Connected TV so far has been an experiment in futility, and it’s due to one thing: the act of typing out letters, either with a keyboard or a remote control, is just plain unnatural.
Attempts to integrate PCs, create set-top boxes with keyboards, and redesign interfaces are all leading nowhere fast. Techies love them and will play with them and maybe even figure out how to use them, but for mainstream TV viewers it’s just not going to happen.
I read a comment on an article today that said it all for me:
Smart TVs will fail because most people watch TV to avoid thinking.
There’s a great book on web design called “Don’t Make Me Think“. Many of the same user interaction principles apply to connected TV, but the barrier of the keyboard and mouse remains. A lot of the actions we now find intuitive on a PC just aren’t that way on a TV. If you stream TV content to your PC, you watch on a smaller screen and leverage the usability features you’re used to from the web, but you give up the big screen living room experience.
There are a lot of smart TV announcements at CES. Lenovo announced the Android K91, and there’s the LG Google TV with their magic motion remote which integrates qwerty capability with voice recognition. Further confusing matters, Canonical showed off their Ubuntu TV concept.
These are attempts to differentiate, so manufacturers can capture users. (Another problem: if you switch TV brands, you get to relearn everything about the interface.) But these operating system and visual redesigns won’t ultimately win users without some help, and it will come in one of two forms to make input more natural:
Smartphone or tablet app
I know, the Apple fans reading this are thinking that voice will immediately trump everything else, and it’s a distinct possibility that turns out to be true. We’ll talk about that in a second. There is a use case emerging that may make sense for apps, and it’s not just putting the remote control on the phone.
It’s a reality that most people armed with smartphones or tablets are engaged in some form of social networking while watching TV, unless they are fully engaged with a new-to-them movie, event, or premiere programming. What if the social experience was more integrated with the mobile device?
Shelby rolled out TouchPlay at CES. Here’s their vid. They have completely rethought the way their web app works, and integrated it with the TV experience.
To activate TouchPlay, turn on AirPlay with Mirroring in your iPad settings and when you launch the Shelby app, you’ll be greeted with gorgeous full screen video on your TV that has that familiar Shelby look and feel. We’ve also added a gesture remote, which turns your iPad into a no-look controller so you can kick back and fully enjoy what you’re watching.
If the tablet on your lap on the couch translated your gestures into stuff happening on the TV across the room, naturally, it’d be huge. I can’t find any evidence that the Google community is after this type of functionality, but it’s not far fetched. (Comment with a URL if you know something.)

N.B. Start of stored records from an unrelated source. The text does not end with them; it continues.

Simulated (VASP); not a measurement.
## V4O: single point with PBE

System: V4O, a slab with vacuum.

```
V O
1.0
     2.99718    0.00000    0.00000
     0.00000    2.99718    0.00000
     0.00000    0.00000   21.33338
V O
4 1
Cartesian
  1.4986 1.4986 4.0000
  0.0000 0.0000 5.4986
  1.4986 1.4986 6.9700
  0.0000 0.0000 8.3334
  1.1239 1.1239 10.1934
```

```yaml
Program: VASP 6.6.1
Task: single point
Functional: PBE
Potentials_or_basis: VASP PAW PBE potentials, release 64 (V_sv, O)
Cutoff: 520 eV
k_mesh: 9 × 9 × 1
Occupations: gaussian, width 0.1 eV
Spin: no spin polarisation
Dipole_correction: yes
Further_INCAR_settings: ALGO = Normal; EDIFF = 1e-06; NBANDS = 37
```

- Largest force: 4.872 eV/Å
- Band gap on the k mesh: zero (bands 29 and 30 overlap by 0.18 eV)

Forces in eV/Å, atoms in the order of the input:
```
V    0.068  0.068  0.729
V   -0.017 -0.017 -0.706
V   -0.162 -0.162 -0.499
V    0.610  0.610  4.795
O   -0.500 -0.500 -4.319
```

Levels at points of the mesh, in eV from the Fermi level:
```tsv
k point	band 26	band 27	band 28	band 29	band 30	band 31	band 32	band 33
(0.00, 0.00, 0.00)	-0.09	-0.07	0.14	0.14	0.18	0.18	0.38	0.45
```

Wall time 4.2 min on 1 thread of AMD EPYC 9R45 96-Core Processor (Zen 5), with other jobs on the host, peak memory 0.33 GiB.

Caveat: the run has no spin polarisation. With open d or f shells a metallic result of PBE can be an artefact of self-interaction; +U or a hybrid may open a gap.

Then there is voice input. The LG Magic Motion remote has limited voice control capability, but not the full range of things users will want. Searching for content, posting status updates, and controlling the experience via voice could transform the whole TV landscape.
We’ve seen the beginnings with Microsoft Kinect Voice and it’s integration with Bing. For Xbox 360 users it’s a great idea, but this kind of thing needs to move into the TV.
At CES, Nuance introduced Dragon TV. They’re trying to take advantage of how people are starting to interact with phones and cars using natural voice commands. They’ve got the most experience and patent IP and it’ll be interesting to see how OEMs adopt their technology.
Of course, the 800lb gorilla in the room is Apple, and the world’s worst kept secret of applying the Siri interface to what presumably would be branded iTV. Apple could have an instant winner with their design principles applied if they line up all the pieces.
All these voice innovations will require a better content API to be truly effective. Speech to text is pretty good in today’s technology, so posting a status update in lieu of a keyboard should be possible. Searching for and sifting the right content will be the true test, and presents a higher level of difficulty. (“TV, find me an image of Rick Santorum” could produce a really undesirable result in your living room. There’s an infinite range of those kinds of things that we’re learned to manage in a full web browser.)
That’s why there still may be a case for tablet/TV integration. Nuance, interestingly, has both sides of this game covered since they acquired Swype. Instead of opening up a huge keyboard on-screen to send a Tweet, the keyboard could be on the tablet, with the text appearing on the TV and the rest of the gesture control available.
There’s also the whole idea of HTML5 speech input, which could make an app much more portable to different platforms (Apple or Google or Ubuntu). There is also a great case for mobile sites optimized for phones – the same interface would apply to a 1/3 TV screen view. I have often wanted to pull up baseball-reference.com while watching a game, and if I had an easy interface to do that in 1/3 of the TV screen with the other 2/3rd still showing the game, then swap that out for the Twitter feed, it’d be awesome.
Whatever the winner here, it’ll have to be a much more natural act than using a keyboard and a pointer, or a motion game controller or remote, trying to type words. Connected TV will only start to move when this gets solved.